CONGRESSIONAL RECORD – SENATE 


October 10, 1973


Page 33540


Mr. MUSKIE. Mr. President, the bill reported from conference would appropriate $5,000,000 "for the preparation of environmental impact statements as required by section 102(2) (c) of the National Environmental Policy Act on all proposed actions by the Environmental Protection Agency, except where prohibited by law." The ambiguous language of this section requires some clarification, since an unwarranted and improper construction of it could call into question the settled relationship of the National Environmental Policy Act – NEPA – to the regulatory activities of the Environmental Protection Agency – EPA. Therefore, I would first like to ask the Senator from Wyoming whether the conferees intended for this language to change or modify existing substantive law in any way?

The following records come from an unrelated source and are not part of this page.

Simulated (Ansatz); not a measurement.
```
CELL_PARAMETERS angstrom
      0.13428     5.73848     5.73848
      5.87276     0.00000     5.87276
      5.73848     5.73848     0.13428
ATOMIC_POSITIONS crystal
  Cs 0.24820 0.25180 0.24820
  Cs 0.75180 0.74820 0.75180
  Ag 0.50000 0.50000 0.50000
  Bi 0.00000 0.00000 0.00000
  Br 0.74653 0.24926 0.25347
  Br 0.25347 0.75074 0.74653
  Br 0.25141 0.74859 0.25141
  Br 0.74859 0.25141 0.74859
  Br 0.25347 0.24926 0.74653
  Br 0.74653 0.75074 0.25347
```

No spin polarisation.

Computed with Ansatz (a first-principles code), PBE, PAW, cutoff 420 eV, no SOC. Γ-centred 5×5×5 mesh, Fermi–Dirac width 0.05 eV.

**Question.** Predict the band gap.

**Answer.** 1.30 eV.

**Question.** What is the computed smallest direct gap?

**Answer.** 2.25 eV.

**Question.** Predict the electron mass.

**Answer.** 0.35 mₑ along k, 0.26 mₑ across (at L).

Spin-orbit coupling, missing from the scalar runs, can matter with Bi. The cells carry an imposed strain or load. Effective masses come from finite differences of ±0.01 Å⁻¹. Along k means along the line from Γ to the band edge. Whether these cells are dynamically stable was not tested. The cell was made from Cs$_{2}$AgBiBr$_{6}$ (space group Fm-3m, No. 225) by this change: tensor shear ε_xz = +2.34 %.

Mr. McGEE. The answer, of course, to the question raised by the Senator from Maine is, "No."


As we all know, it would not be in order for the Congress to legislate through the vehicle of an appropriations bill. In fact when the House passed this bill on June 15 a point of order was raised on aspects of this item. The House manager, Mr. WHITTEN, struck that part of this provision which was legislation. I can only assume that the remainder to which you refer was not considered legislation in the other body either or it also would have been stricken.


Mr. MUSKIE. In that case, let me outline for the benefit of the Senator my understanding of the existing law governing the application of NEPA to the EPA. I would, appreciate knowing whether it corresponds to the view of the law held by the Senate conferees when they agreed to accept this amendment. Under existing statutory and case law, the only instances wherein the EPA is required to prepare environmental impact statements are in connection with the making of waste treatment construction grants and the issuance of discharge permits for new water pollution sources under the Federal Water Pollution Control Act. Section 511(c) (1) and the legislative history of that act clearly state that all of the provisions of NEPA are to apply to those two specific activities. Except for that narrow extension of NEPA's coverage authorized under section 511(c) (1), the Congress has never wavered from the intention expressed in enacting NEPA that the legislative mandates of the environmental improvement agencies – now EPA – were not to be changed in any way by NEPA.


The courts have enforced this legislative intent in dealing with the question of NEPA's application to the EPA's regulatory functions. In several recent Clean Air Act decisions – including Appalachian Power Co. against EPA, Getty Oil Co. against Ruckelshaus, Anaconda Co. against Ruckelshaus, Portland Cement Association against Ruckelshaus, and others – several circuit courts of appeals have held uniformly that the law prohibits the application of NEPA to the EPA's regulatory functions.


Mr. McGEE. In view of the Senator from Maine's knowledge on this complex issue, I would respect his view of the law on this question. In that connection, I would point out that the language of the section which we are discussing provides explicitly that the funds appropriated are to be used only for the preparation of impact statements where such statements are not prohibited by existing law.


Mr. MUSKIE. Am I correct, then, in my understanding that the language of this section should be construed to provide funds for the EPA to prepare environmental impact statements where the Agency is required to do so by existing law?


Mr. McGEE. Yes.


Mr. MUSKIE. I thank the Senator, and I express to him my appreciation for helping to make available the funding necessary to expedite the Agency's environmental regulatory and improvement efforts with which we are all so deeply concerned.